Cincinnati feature week, part two

John Witherspoon was onstage and I was watching from the back of the room, first show Friday.  He was winding down his act and yelled, “Chris!  Chris!  How am I doing?”  I froze.  I think he’s talking to me…  “Chris!  How am I doing on time?”  I jumped up and began thinking – I’m the feature, I’m not supposed to light the headliner…  “Chris?”  I ran up to the edge and yelled, “You’re good!  I’m here!”  From behind me, the sound guy, whose name was also Chris said, “He’s talking to me.”

I felt like quite the asshole.  Shame draped over me like a wet blanket.  I put my head down and went back to my spot.  I vowed at that moment never to offer help to another person ever.  If someone bursts into flames onstage and calls my entire Christian name, I will stare at them and flick cigarettes.  It couldn’t have been more of a boob unless I took off my clothes and Superfly Snuka-ed the front row.

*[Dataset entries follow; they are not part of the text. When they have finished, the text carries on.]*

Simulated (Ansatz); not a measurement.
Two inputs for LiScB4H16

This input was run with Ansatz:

One Reply to “Cincinnati feature week, part two”

  1. the mature side of me says good for you, discretion is the better part of valor; the flip side wants to ask sound-man “Chris,”what are you deaf? Or just plain dumb?, you heard the man ask the question 3 times, maybe you should buy a hearing aid and a digital watch, they are easier to read than the analog watches ith the big hand and the little hand.